The default output is a compact lead sheet in chat. Create a CSV or spreadsheet only when the user asks for a file or when the result set is large enough that chat would be hard to use.
Inputs to Collect
If missing, infer reasonable defaults and continue:
base_location: address, town, landmark, or area.
radius_km: default 20 km.
categories: default negozi, palestre, ristoranti, parrucchieri, estetisti, studi professionali.
max_leads: default 15.
language: match the user's language.
output: default chat table; optional CSV.
Ask a concise clarification only if the base location is missing and cannot be inferred.
Compliance Guardrails
- Use the integrated browser as an assisted research tool, not as a bulk scraper.
- Do not bypass CAPTCHAs, login walls, rate limits, bot protections, or paywalls.
- Do not extract or resell Google Maps data at scale.
- Prefer public business facts and official business contact channels.
- Avoid collecting personal emails or private personal data unless the user explicitly provides a lawful basis and the source is clearly public business contact information.
- If using Google Maps manually in the browser, treat it as a discovery aid. Cross-check important details with independent public web sources such as the business website, social pages, directory listings, or search results.
Browser Research Workflow
- Open the browser and search for the requested category near
base_location.
- Build a candidate list from visible local results, search results, public directories, or business pages.
- For each candidate, inspect enough public sources to fill the lead fields.
- Search the exact business name plus city/town to check whether a real website exists.
- Classify website status:
No site found: no credible standalone website after cross-check.
Social only: Facebook, Instagram, WhatsApp, Linktree, booking portal, or marketplace page only.
Weak site: standalone site exists but looks outdated, broken, very thin, non-mobile-friendly, or missing clear contact/conversion flow.

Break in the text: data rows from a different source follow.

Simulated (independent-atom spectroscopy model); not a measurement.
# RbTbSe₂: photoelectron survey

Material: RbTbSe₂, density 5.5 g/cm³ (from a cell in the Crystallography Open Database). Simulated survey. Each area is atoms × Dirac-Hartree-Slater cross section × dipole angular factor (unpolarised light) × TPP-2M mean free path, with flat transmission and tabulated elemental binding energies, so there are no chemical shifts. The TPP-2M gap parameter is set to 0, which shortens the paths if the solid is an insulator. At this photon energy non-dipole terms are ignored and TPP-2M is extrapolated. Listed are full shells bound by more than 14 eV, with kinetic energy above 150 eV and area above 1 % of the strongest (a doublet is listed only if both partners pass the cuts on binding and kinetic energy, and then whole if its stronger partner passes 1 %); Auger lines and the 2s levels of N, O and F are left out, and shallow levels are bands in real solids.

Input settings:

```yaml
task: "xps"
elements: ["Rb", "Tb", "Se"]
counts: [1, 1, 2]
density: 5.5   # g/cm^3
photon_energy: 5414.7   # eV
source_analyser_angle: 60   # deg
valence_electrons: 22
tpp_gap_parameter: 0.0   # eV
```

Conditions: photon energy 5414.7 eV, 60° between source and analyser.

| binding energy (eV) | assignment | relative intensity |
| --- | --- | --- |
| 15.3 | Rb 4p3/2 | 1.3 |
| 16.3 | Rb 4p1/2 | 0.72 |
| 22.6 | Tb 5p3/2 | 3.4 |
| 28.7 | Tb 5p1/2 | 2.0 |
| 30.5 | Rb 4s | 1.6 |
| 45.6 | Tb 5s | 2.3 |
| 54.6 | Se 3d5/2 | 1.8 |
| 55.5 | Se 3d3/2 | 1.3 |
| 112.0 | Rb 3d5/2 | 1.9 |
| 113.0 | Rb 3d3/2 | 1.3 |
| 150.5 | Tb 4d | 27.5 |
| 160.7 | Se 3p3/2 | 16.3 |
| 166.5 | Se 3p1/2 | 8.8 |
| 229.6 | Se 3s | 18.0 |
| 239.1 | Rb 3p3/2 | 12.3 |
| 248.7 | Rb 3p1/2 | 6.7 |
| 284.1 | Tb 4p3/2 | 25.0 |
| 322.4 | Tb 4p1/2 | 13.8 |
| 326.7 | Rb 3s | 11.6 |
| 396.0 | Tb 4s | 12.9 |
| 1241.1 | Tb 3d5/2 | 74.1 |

Has site: credible standalone site exists.
- Mark confidence:
High: confirmed by at least two sources or official page.
Medium: one credible source plus consistent search evidence.
Low: incomplete or ambiguous evidence.
When the user explicitly asks for subagents or parallel verification and subagents are available, split candidates into non-overlapping batches and ask each subagent to verify only website/social/contact status. Do not use subagents for the immediate browser search if it blocks progress.
Lead Scoring
Use this simple score:
Hot: no site found or social only, phone/contact present, active business, near the target area.
Warm: weak site, poor online presentation, or only marketplace/booking page.
Low: good website already present or low confidence.
Skip: closed, duplicate, outside radius, irrelevant category, or not a business prospect.
Output Format
For chat output, use a concise markdown table:
| Score | Business | Category | Area | Distance | Website status | Website/Social | Phone | Why it is a prospect | Confidence |
|---|
Rules:
- Keep
Why it is a prospect short and actionable.
- Use
Not found instead of leaving blank fields.
- Include source links when possible, but do not overload the table with many URLs.
- After the table, add
Best first outreach targets with the top 3 leads and one practical reason each.
- If confidence is low, state exactly what remains uncertain.
CSV Columns
When returning CSV-style rows or creating a file, use these columns:
score,business,category,area,distance_km,website_status,website_url,social_urls,phone,source_urls,why_prospect,confidence,notes
Quality Checks
Before finalizing:
- Remove duplicates.
- Do not label a lead
Hot if a real standalone website was found.
- Do not claim a site is missing unless at least one exact-name web search was attempted.
- Prefer fewer verified leads over many weak guesses.
- Include the search location, radius, categories, and date in the final response.